New Years Resolutions

The journalists featured in Hotline’s piece:

    Newsweek’s Jonathan Alter: “To empty the dishwasher more, lecture the kids less and try to stay focused more on political substance than the horse race…”

    Houston Chronicle’s Julie Mason: “In 2007, I resolve to definitely get serious about work; I will quit pinching Tony Snow’s butt and then pointing at Jim Axelrod; I will stop stealing Ken Herman’s jokes and blogging them as my own, I will not marry Kid Rock (again), I will exercise more, drink less (in Waco), resist the urge to write some swoony piece about Obama one week then a crappy one the next, and always wear panties when exiting the motorcade.”’s Chris Cillizza: “Eat more vegetables.”

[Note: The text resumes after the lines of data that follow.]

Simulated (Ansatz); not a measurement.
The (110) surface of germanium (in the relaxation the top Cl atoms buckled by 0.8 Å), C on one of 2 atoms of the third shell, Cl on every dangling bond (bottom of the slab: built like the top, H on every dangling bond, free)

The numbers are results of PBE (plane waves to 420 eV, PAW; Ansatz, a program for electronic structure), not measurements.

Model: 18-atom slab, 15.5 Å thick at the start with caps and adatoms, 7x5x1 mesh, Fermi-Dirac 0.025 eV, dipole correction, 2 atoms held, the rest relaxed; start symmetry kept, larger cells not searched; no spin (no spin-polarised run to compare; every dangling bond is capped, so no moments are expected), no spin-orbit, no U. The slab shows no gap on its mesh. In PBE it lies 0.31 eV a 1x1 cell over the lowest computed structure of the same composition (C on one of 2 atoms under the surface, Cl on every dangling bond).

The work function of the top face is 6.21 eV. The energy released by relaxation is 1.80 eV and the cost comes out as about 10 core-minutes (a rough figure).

    ATR’s Grover Norquist: “To put Ronald Reagan on the $20 or the $50 bill. Offer DC and Puerto Rico a deal on statehood for a slight name change. Or get a present state named after Ronald Reagan: do we really need two Dakotas and two Carolinas?”

    NBC News’ Elizabeth Wilner: “E-mail less, call more.”

    New York Times’ David Brooks: “1. Lose 20 pounds and eat my way through the Iowa State Fair. 2. Say something positive about Obama for once. 3. Persuade 3 more conservatives to read NY Times. 4. Sell more books than Friedman, Woodward and Gladwell. (Must remember to write one, first). 5. No more Mr. Nice Guy.”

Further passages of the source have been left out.